Saturday, February 13, 2010

Research I've read

"Written in my Soul: Rock's great songwriters talk about creating their music"
by Bill Flanagan (Comtemporary Books Inc., 1986)

Flanagan quotes Bob Dylan as saying that up until Eric Burdon recorded it, "House of The Rising Sun" was sung from a woman's point of view.

That's fascinating all by itself. Frankly, I've only ever heard Burdon's version, and couldn't think of the song any other way. Changing the gender of the POV person in a song like that changes the whole flavor of the piece. Makes you think about the words you choose.

Chuck Berry's interview was illuminating. He seems, at least at the time he spoke with Flanagan, to have been mostly after money (although Lonn Friend's book, discussed next, indicates Berry was also after women). Here I thought Berry was gonna be at least somewhat appreciative of the public's wild acceptance of the unique way he approached rock, but he says he just wanted commercial hits.

Maybe that shouldn't surprise me. Commercialism didn't arrive with the Charlie Brown Christmas special.

Sting, Bono, Pete Townshend, Richards and Jagger, Joni Mitchell, Elvis Costello and Van Morrison are also included. Keith Richards came across as being concerned with creating good songs, shattering my assumption that he was mostly interested in money.

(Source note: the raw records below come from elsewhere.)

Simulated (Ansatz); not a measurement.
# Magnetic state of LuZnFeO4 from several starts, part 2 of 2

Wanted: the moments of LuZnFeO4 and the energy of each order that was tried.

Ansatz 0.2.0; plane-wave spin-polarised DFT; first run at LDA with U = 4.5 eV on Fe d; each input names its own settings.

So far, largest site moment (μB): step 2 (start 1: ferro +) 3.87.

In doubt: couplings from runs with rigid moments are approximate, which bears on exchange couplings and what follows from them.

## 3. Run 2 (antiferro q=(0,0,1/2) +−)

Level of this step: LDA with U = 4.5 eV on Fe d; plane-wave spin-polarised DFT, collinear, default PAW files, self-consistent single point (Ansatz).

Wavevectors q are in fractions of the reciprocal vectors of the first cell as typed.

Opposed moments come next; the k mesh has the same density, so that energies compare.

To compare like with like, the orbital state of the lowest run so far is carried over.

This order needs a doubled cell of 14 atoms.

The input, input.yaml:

I didn't learn much about "how to write songs" because the artists talked about ideas and generics, how insubstantial the whole process is - like fiction writing. Paul Simon, in particular, veered off into how he changed chords and got so technical, I was lost early in the conversation.

I like Flanagan's interview style. He kept it easy and friendly. The artists appeared to enjoy discussing their work and their lives with him. I'd love a second volume.